So, I’m still not really sure where you’re going with your questions. (Nicely and not at all trying to be sarcastic . . .) Where is this leading ?

You said: “Maybe I am not understanding a vegan’s concept of “cruel to animals” properly. If someone were to tell me that raising animals for food was inherently cruel, I would liken that (and I have, in this thread) to my own notion that slavery is inherently cruel. And I would most emphatically not tolerate slavery. That is, quite simply, something i do not tolerate.”

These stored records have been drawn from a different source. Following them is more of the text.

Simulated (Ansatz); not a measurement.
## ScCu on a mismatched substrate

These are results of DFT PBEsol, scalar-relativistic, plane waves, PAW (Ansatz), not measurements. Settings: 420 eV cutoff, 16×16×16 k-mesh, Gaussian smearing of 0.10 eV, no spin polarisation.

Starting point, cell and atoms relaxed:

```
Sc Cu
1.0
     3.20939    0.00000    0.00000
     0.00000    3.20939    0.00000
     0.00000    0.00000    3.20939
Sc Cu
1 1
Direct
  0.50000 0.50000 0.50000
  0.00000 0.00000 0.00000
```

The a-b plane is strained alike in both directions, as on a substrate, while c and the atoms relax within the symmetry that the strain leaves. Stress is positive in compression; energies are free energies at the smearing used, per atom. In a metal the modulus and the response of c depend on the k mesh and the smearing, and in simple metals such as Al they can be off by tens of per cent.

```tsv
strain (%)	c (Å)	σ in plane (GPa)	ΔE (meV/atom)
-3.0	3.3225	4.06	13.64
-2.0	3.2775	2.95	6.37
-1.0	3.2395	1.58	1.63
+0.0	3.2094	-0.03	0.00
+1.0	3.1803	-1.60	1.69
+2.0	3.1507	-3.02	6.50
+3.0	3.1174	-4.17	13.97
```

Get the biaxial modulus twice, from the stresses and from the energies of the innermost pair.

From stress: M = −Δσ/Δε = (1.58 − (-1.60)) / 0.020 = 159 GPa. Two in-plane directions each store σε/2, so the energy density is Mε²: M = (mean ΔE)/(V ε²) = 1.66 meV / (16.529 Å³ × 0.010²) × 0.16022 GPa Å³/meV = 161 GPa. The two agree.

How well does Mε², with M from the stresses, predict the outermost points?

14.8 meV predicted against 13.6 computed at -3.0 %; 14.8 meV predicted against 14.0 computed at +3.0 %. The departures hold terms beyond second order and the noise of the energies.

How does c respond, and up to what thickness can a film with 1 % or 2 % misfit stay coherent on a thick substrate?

So, I guess the big question is: Then why do you tolerate eating meat? How can you justify/tolerate your own, personal choice of supporting and engaging in something you feel is akin to (comparable to in terms of cruelty) slavery?
Best,

TGD

Oh, I am not looking for a pro-vegan argument. I simply eat meat because it tastes good, and in the general case, I do not care about animals at all.

I’m looking to understand why it is that someone might expect a vegan to simply deal with it. That, if they weren’t to deal with it then they would be unreasonable. I don’t expect a vegan to deal with it, and in that, I find their position reasonable.

So it isn’t that I’m going anywhere, but rather looking to see where I am. Am I reasonable to agree with the intolerant vegan? I feel that I am, but that comes from my own notions of what it is to be vegan, which admittedly I do not understand any more than an atheist understands what it is like to believe in God. Which is to say, I recognize the sounds, but I’m not clear on the meaning.

Well, obviosuly, I think you’re reasonable to agree with the intolerant vegan. But, that goes without saying . . .

So. Are you saying that you personally believe vegans are, in fact, more “moral” people than omnivores, and don’t deserve to be called “unreasonable” or “intolerant”?

Now, are you talking about being sympathetic and understanding to vegans in general (as a way of life), or being understanding of a particular vegan, with whom you may find yourself going out to eat with?

Also, I don’t think that comparing veganism with religions is the best analogy. Much better to equate veganism with a philosophical movement, a la feminism, environmentalism, or any other -ism that suits your fancy.

I’m sorry, I still can’t really see what you’re reaching for. Are you looking for reassurance? Are you looking for someone to villify vegans? Are you looking for some vegan recipes? I can’t really tell. Please elaborate.

Best,

TGD

I am looking to answer the question: is it reasonable for the vegan to live with a meat eater? And, is it reasonable for a vegan to demand their SO stop eating meat?

I only brought up religion because that is what first came to my mind. “If a catholic and a jew can live together happily, I am sure she could manage to stay with you” [to my friend]. To be honest, I still feel that that makes sense, except to say that now I am sort of in amazement at the catholic and the jew instead of the other way around.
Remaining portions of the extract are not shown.